Complainants celebrate 99th anniversary of pre-Partition property dispute case

Complainants of a pre-Partition property inheritance case celebrated its 99th anniversary on Thursday by cutting a cake in the compound of the Supreme Court (SC), DawnNews reported.

The case, which dates back to 1918, revolves around a dispute over the inheritance of 700 acres (5,600 kanals) of land in Bahawalpur. It was transferred from a Bahawalpur court to the apex court in 2005.

A three-judge bench headed by Chief Justice of Pakistan Mian Saqib Nisar heard the case. However, due to the absence of both the prosecution and defence lawyers, the case was adjourned.

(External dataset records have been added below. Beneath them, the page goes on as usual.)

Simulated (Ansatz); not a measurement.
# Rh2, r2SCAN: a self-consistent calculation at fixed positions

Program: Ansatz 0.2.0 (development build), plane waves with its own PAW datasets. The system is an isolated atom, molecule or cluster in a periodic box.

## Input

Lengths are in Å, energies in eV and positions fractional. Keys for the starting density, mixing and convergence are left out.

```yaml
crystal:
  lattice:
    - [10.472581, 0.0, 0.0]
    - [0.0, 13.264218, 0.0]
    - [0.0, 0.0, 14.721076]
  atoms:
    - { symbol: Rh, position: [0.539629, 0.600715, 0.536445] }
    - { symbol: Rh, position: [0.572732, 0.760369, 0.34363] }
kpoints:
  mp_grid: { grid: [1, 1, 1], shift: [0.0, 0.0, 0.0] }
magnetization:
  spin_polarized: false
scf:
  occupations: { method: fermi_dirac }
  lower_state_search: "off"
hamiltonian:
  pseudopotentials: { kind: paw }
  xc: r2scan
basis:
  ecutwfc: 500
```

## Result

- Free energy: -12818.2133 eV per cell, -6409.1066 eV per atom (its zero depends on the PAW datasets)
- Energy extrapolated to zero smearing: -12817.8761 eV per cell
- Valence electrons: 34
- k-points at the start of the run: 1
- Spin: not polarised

The complainants, who travelled from Bahawalpur to Islamabad, claimed their elder Shahabuddin, son of Sher Khan, was the owner of the land. He died in 1918, and the dispute has been going on since then.

There are an estimate 2 million pending court cases in Pakistan to date, with an approximate 30,970 pending before the Supreme Court.

The backlog may be indicative of a weakened criminal and civil justice system delivery mechanisms.

Without more vigorous implementation of existing rules and procedures, say jurists, and extensive judicial reforms, the log jam is unlikely to be settled.

It is next to impossible that, with the existing number of judges, prosecutors and courts, these cases are likely to be resolved in the near future.

Even a marginal reduction in these figures is impossible, say legal observers, unless substantial amendments are introduced to the Pakistan Penal Code, the Civil Procedure Code, the Criminal Procedure Code and the Evidence Act.

Another way to reduce the burden on courts and prisons is alternate dispute resolution mechanisms for lesser offences.

When judges are overburdened, they prefer to adjourn cases instead of conducting lengthy hearings which cause further delays. Moreover, certain litigators are known to drag cases for lengthy durations depriving petitioners of justice.

Given that most poor petitioners are unable to bear expenses for lengthy court cases, many stop pursuing their cases and judges dismiss their petitions for non-prosecution.